The Leader
Life & Arts

Bringing two worlds together: Aspire Arts for Inclusion Workshop

ELYSE GRIECO

Life & Arts Editor

 

Aspire of western New York held their Arts for Inclusion Workshop at the Fredonia Technology Incubator last Friday morning.

Aspire is an organization that helps those with developmental disabilities learn how to live independently and recognize their full potential.

Their mission with this workshop was to show the impact of art in our community and how it creates a sense of belonging for the disabled.

iXpress is the art program that Aspire offers to the community.

It includes all forms of art from sculpting and painting to theater and videography.

The artists that iXpress works with are not always able to express how they feel.

Through the program, they are able to tell their stories and shared experiences through the artwork that they make.

One of the benefits this talk emphasized was the relationship that is built between the artists that Aspire serves and their artistic instructors.

Many of the artists in the program lack the skills to create the art they want to on their own.

Due to this, they are often linked with a mentor to help make their pieces.

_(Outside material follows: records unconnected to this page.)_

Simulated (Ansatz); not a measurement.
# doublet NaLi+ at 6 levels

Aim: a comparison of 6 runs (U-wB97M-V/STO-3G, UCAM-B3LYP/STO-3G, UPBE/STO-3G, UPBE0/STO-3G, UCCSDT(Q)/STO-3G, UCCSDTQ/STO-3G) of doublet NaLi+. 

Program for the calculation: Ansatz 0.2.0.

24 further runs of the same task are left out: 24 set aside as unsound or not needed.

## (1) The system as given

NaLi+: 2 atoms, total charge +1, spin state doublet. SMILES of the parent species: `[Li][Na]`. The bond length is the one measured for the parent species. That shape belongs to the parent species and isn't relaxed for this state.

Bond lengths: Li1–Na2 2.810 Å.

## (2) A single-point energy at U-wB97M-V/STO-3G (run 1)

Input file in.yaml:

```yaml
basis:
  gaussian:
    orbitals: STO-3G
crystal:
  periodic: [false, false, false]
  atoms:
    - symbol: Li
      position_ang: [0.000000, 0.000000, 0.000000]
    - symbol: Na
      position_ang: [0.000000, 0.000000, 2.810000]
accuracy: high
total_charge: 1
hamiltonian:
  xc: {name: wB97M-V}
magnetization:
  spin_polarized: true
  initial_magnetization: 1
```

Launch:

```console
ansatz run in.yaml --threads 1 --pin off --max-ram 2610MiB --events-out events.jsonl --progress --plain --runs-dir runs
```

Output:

Alex Glenfield, an Aspire art instructor, believes that this bond is crucial.

“There is a relationship between the artist and instructor that becomes a friendship,” he said.

This is just one of the aspects the program has that helps the disabled feel included in society.

The workshop included a tour of the gallery featuring artwork made by iXpress artists.

It also featured a screening of a short film created using humor to help explain the differences between the worlds of people with handicaps and the rest of their community.

The second part of the workshop focused on the Spirit Gallery, a new innovative idea that iXpress has developed.

Heath Bartle, also an art instructor with iXpress, proposed the idea for this new gallery.

Through this, he hopes that people with and without disabilities can integrate together and no longer be two separate worlds.

“This gallery is designed to familiarize the community with the exceptional abilities of disabled artists while at the same time showcasing artists from the community without disabilities,” said Bartle in his proposal for the Spirit Gallery. “All work shown in the gallery will go through a judging process by the gallery director and staff of the gallery who will include artists to keep the standards of the gallery unbiased.”

It will also include a store to sell merchandise, conduct workshops and run an art rental program where restaurants and businesses can rent collections to put on display.

iXpress hopes that many artists involved will also become art instructors and help artists who need it.

The development of the Spirit Gallery is currently underway.

It will not be a place for those with disabilities but a place that is open to everyone, disabled or not.